THE GREENS at Leamington’s Victoria Park were looking pristine as the Commonwealth Games lawn bowls and para lawn bowls competitions got underway.
From Northern Ireland to the Norfolk Islands, and from Jersey to Jamaica, competitors from more than 20 countries and territories are battling it out for the medals in singles, pairs, triples and fours competitions until Saturday August 6.
Lawn bowls has been played at Victoria Park since 1909 and the current five Warwick District Council-cared for greens are now recognised as among the best in the world.
They annually host the Bowls England National Championships, attended by 30,000 people, and have also twice been the venue for the Women’s World Championships.
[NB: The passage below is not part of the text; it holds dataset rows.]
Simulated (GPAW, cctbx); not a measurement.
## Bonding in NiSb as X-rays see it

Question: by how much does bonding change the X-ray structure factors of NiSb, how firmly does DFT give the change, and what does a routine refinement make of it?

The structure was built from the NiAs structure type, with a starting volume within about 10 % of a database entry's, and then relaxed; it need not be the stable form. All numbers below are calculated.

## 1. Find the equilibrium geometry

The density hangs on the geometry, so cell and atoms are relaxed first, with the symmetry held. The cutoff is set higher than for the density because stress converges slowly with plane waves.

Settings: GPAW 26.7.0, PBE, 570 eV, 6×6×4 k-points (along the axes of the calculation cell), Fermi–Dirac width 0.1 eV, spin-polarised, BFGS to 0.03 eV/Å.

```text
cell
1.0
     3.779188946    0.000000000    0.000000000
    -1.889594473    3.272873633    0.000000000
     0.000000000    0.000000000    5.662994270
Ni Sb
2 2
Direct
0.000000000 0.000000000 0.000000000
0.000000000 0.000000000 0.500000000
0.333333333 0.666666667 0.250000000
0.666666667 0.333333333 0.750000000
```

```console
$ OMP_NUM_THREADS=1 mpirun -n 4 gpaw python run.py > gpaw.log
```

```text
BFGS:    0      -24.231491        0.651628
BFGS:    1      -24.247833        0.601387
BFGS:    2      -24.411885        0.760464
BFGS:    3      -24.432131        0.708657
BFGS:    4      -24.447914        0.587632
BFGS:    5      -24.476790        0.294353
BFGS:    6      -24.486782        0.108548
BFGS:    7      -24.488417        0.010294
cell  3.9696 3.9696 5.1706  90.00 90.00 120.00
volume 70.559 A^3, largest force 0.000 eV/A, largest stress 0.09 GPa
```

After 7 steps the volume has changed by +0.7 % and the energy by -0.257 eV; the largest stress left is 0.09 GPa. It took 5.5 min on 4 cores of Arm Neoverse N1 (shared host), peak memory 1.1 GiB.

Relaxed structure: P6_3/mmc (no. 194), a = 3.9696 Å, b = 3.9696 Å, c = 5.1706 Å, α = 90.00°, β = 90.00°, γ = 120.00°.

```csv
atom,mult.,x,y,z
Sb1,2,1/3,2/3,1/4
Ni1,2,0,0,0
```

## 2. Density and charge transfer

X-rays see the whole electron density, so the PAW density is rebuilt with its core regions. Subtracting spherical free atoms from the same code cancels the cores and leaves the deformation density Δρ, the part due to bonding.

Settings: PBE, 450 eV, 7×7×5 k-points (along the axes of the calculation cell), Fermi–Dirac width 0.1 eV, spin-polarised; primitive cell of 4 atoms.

But they have never seen anything on the scale of the Birmingham 2022 games. Security, as is to be expected, is extremely tight, and a large part of the park has been cordoned off, including an area laid out with solar panels, with organisers aiming to stage the first Commonwealth Games with a carbon-neutral legacy.
On the greens, up to 5,000 fans per day can watch the action at the venue from specially erected grandstands, while audiences around the world can catch it live online and on television.
Lawn bowls is one of the core Commonwealth Games sports having been played at every games since 1930, with the exception of Kingston, Jamaica in 1966, where there were no available facilities.
Many may think of lawn bowls as a genteel sport which is only the preserve of the retired, but those who take the time to tune-in will quickly learn how wrong they are, and that it is highly competitive and very much a cross-generational sport.
Anyone who still needs proof only need goggle the name Aaron Wilson, who dispelled any myths about lawn bowls being ‘stuffy’ when he whipped off his shirt footballer-style amid wild celebrations after securing gold at the games in Australia four years ago.
The sporting focus will switch from Leamington to Warwick on Sunday (August 7) when the county town will host the men’s and women’s cycling road races. The circular route starts and finishes at Myton Fields in the shadow of the castle.